Spring Quintiles Seminar Series: Joseph Hotz, Professor of Economics at Duke University

Joseph Hotz, Ph.D will present on “University Differences in the Graduation of Minorities in STEM Fields: Evidence from California”

Tuesday, March 24, 2015
2:00-3:30 pm

Location: The Schaeffer Center at the University of Southern California, Verna and Peter Dauterive Hall (VPD), Room 116

About Joseph Hotz:
V. Joseph Hotz is the Arts and Sciences Professor of Economics at Duke University. Hotz earned his Ph.D. in Economics from the University of Wisconsin-Madison in 1980 and has held faculty positions at Carnegie Mellon, University of Chicago, and UCLA. His areas of research include economics of the family, economic demography, labor economics, applied econometrics, and social program evaluation. 

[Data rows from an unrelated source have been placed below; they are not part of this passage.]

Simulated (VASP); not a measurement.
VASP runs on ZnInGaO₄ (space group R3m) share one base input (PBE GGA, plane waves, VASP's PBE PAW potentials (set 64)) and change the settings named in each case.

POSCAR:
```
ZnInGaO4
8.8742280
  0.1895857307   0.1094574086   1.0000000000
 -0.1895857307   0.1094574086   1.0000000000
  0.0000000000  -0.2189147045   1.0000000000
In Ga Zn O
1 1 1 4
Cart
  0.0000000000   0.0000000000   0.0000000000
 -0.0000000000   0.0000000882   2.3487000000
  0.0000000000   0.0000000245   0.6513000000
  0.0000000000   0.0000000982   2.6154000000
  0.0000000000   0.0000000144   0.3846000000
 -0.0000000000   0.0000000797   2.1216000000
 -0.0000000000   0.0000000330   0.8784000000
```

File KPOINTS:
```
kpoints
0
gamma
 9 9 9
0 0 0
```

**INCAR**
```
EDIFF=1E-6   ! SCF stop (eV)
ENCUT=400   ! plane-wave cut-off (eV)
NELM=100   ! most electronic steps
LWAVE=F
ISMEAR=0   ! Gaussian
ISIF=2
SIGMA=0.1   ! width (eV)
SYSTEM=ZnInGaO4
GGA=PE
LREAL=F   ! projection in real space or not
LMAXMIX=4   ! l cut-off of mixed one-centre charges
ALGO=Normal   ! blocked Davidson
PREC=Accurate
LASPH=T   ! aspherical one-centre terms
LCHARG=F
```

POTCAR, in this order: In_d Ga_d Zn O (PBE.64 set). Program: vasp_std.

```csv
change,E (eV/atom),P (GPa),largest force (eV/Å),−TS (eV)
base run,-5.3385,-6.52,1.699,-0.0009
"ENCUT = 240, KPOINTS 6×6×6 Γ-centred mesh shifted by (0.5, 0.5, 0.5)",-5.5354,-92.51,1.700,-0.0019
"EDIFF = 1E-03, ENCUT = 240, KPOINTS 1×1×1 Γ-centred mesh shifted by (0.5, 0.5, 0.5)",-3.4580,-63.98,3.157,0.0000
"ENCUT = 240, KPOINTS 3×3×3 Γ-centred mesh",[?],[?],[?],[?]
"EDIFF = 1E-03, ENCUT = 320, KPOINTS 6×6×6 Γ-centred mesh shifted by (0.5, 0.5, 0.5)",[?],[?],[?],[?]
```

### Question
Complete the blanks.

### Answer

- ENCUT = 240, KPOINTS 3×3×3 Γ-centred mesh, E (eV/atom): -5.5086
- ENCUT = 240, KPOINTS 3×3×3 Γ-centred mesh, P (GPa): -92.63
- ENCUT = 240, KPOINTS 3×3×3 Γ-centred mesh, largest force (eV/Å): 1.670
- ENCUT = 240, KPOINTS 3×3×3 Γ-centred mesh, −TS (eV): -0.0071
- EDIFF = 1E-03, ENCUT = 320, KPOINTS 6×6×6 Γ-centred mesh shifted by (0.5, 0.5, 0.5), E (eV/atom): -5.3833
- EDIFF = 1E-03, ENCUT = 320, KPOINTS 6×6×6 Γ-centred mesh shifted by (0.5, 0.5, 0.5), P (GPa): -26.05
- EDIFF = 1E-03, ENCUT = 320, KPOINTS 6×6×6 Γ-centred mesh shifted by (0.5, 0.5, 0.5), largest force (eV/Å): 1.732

Hotz has worked on topics that include the relationship between married women’s labor force participation and childbearing; costs and consequences of teenage childbearing; impacts of early work and schooling experiences on subsequent wages; effects of the EITC on the labor force attachment; and the effects of regulations on the availability and quality of child care services in America. 

Hotz is principal investigator of the Add Health Parent Study which is funded by the National Institute on Aging. The Add Health Parent Study is collecting data on intergenerational linkages in health and health behaviors; cognition, personality and preferences; and ties, transfers and obligations between parents and their adult children, who are members of the National Longitudinal Study of Adolescent to Adult Health (Add Health).

Hotz is a Fellow of the Econometric Society and past president of the Southern Economic Association.